The move comes just six weeks after another major UK player, Legal & General, sold its Australian business - also to Colonial - for A$892m.
It leaves Norwich Union, which lost out in the bidding for the Legal & General business, as the only UK insurance group with a significant stake in the Antipodean insurance market.
Analysts hailed the Pru's decision to withdraw from the market as sensible, particularly given the price it was able to achieve. "It was a case of either get bigger or get out," said one.
The sale will yield an immediate exceptional profit of pounds 200m which will be booked in the figures for the year ending 31 December 1998.

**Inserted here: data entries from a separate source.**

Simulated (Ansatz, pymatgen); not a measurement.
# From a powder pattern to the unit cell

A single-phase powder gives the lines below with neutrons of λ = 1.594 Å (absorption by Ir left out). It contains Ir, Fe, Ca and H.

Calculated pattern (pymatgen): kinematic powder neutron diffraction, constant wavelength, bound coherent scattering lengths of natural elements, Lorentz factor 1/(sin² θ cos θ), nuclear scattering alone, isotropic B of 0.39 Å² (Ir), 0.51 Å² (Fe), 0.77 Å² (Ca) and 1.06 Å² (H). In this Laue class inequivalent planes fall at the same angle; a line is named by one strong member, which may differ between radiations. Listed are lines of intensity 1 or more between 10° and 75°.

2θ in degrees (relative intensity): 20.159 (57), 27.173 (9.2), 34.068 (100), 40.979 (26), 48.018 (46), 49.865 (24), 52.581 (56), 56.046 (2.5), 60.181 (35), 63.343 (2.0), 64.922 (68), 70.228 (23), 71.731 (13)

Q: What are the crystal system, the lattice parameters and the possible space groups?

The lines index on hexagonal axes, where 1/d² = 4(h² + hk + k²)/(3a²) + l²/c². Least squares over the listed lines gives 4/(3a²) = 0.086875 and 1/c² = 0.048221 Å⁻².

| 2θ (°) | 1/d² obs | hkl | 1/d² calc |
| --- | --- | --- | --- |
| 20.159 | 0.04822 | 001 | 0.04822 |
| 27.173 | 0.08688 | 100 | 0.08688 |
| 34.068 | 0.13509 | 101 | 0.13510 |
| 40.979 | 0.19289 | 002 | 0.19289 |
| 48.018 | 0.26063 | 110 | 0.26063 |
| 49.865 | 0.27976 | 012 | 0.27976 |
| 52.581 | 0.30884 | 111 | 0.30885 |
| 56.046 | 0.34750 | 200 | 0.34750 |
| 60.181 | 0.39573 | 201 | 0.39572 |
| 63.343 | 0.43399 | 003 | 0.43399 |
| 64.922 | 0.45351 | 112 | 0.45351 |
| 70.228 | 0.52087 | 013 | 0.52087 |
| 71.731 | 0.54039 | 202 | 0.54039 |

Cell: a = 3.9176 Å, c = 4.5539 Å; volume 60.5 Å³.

The Australian market is in the throes of consolidation following the flotation of both Colonial and rival AMP last year, which sparked a price war in the insurance sector.
Keith Bedell-Pearce, Prudential's director for international affairs, said: "Whilst we made excellent progress in New Zealand, the overall market size restricted future growth prospects."
However, the Pru saw its share price fall yesterday by 10p to 750p on concerns that the company's growing cash pile would add to the pressure on Prudential's chief executive, Sir Peter Davis, to pull off a sizeable UK deal.
Mr Davis is still believed to have his eyes on the building society sector, although following Nationwide's narrow vote against conversion an imminent move is thought unlikely.